UPDATE: A ruling by Brazil’s National Judiciary Council (CNJ) now means all notaries public (cartórios) throughout Brazil must “celebrate same-sex civil marriage”; those refusing to grant the marriage licences can be reported to the relevant state judiciary, who can take action against these individuals.
The State of Rio High Court, the Justiça, last week approved so-called “direct authorisation” of same-sex civil marriages, making Rio one of eleven states which have approved gay marriage in Brazil, including São Paulo and the Federal District.
However, there is uncertainty over whether judges in certain areas of Rio state, particularly in the capital itself, will give permission to such marriages.
Judge Valmir de Oliveira Silva, Magistrate General of Rio State High Court, who presided over the change, told Agência Brasil news agency that the revision was now in force, and that same-sex couples would no longer need to first have a stable union (união estável) to convert to a civil marriage, which is already possible.

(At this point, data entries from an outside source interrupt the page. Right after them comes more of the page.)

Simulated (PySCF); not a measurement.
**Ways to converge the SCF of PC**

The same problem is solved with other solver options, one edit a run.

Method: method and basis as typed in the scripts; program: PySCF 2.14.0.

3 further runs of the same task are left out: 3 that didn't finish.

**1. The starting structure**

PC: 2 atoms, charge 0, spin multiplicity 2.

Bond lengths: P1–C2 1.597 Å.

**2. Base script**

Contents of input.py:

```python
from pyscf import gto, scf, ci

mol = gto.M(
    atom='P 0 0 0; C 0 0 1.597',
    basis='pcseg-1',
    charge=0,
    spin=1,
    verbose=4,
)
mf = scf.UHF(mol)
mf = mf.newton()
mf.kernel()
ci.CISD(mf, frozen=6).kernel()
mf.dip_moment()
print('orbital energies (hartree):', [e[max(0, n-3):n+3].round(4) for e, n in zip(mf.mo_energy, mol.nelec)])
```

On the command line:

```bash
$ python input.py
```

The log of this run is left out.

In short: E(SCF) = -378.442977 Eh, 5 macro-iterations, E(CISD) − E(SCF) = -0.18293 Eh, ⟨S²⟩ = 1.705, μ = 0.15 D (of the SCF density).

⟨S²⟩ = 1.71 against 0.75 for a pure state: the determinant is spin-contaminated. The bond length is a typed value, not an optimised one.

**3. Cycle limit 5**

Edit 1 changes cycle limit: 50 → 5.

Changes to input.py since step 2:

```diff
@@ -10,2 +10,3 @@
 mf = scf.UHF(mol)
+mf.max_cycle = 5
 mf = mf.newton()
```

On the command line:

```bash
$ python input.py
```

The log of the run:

While notaries public (cartórios) across the state should now allow same-sex couples to apply for civil marriages, the state will likely see divisions over which judges authorise them: in Rio city itself, judges have argued against such authorisations.
However judges in other districts, such as São Gonçalo, Petrópolis and Teresópolis, are said to be in favour, and notaries public would probably no longer have to submit each request to the judge, in line with general practice with heterosexual marriages. If no challenge to the marriage is made within fifteen days of publication, the couple is considered married.
Previous calls from Brazil’s Supreme Court for judges to allow stable unions to be converted into civil marriages have been disputed by Rio judges, citing the Constitution’s definition of marriage as between a man and a woman; those in favour, however, point to clauses in the Constitution on equality before the law.
Cláudio Nascimento, coordinator of the state’s Rio Sem Homofobia (Rio Without Homophobia) program, described the approval as “a step forward that we should celebrate.” But others slammed the fact that marriage licences would depend on the local judge’s take on the law, meaning clients in one area of Rio would be successful, whereas others would be refused – simply based on address.
However, others have condemned the move – either from an anti-gay marriage point of view, or from more militant gay activists, such as deputy Jean Wyllys, who attacked the decision as one of “absurd inequality,” which had “missed a historic opportunity” to grant true equality to those members of the LGBT community who want to enter into a civil marriage.